These positions are irreconcilable. To spend the bulk of your time and money on a hobby that can be dismissed with a wave of the hand would require an act of cognitive dissonance. Some games do have the potential to be transformative experiences. Talk to Final Fantasy VII fans about the grief they felt when Sephiroth killed Aeris. Ask a few BioShock players whether they saved or harvested the Little Sisters, and why. Such indelible moments may be rare, but they give game developers something to strive for. And they give gamers hope that the next game we play will also engage us intellectually, emotionally, and morally. I can think of no more belittling way to discuss this medium than to ever call something “just” a game. So let’s scrap that argument.
No, Thompson isn’t right when he claims that playing Grand Theft Auto IV is going to teach kids to go outside and shoot cops. Capcom isn’t trying to cash in on Western racism to sell a video game about zombies. The government shouldn’t impose limits on what software parents can buy for their kids. But just because they’re wrong doesn’t mean that anything we do in response is right.

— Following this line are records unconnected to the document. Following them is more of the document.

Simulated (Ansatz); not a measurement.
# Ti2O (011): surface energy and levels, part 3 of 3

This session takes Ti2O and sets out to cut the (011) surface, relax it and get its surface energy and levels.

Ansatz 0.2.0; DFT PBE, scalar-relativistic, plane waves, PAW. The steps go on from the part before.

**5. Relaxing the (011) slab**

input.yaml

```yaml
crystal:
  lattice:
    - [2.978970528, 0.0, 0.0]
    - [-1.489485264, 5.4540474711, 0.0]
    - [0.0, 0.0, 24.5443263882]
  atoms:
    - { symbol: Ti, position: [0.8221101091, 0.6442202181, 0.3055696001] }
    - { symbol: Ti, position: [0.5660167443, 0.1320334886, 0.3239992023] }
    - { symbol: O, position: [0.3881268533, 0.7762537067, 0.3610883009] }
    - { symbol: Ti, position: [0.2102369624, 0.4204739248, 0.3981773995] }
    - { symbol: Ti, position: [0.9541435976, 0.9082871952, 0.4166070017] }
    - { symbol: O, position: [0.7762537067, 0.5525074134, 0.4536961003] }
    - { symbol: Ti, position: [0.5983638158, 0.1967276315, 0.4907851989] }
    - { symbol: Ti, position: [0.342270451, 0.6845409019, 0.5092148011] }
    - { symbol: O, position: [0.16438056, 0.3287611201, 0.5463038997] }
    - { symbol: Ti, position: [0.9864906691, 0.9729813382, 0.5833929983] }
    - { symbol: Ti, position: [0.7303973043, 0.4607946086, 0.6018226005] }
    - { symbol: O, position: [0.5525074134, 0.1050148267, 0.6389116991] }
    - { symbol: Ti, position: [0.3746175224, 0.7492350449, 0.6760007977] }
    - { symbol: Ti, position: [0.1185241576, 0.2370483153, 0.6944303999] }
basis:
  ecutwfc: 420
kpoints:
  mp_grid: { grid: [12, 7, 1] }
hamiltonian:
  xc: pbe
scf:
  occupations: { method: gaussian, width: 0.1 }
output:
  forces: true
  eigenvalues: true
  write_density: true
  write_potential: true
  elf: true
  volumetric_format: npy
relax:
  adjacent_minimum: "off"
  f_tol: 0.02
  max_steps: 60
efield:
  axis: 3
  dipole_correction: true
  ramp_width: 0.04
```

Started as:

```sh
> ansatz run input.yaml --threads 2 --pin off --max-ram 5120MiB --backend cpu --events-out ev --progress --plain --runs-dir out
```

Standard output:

Violence is overblown in some games. Non-whites are underrepresented among video-game heroes. Ironically, Grand Theft Auto is on surer footing than most games in both these regards. It’s true that GTA empowers players to commit violent crimes, but doing so attracts the attention of the police, which in turn makes the game world more perilous for the player. It’s an elegant risk-versus-reward mechanic that makes it much more than a brainless crime simulator. And GTA protagonists since the Vice City installment have been, serially, an Italian-American, an African-American, and now an immigrant from an unspecified Eastern European country. Far from trying to gloss over the diversity issue, Rockstar has embraced it. More developers should be taking this approach.
And more gamers should be pointing this stuff out, too. We do a good job of telling the developers what we want in our games, by voting with our wallets. (Manhunt 2 tanked; GTA IV is expected to be one of the biggest-selling titles of 2008.) But we do a terrible job of communicating to non-gamers what they’re looking at. If we allow our critics to define us, then we will deserve whatever they give us.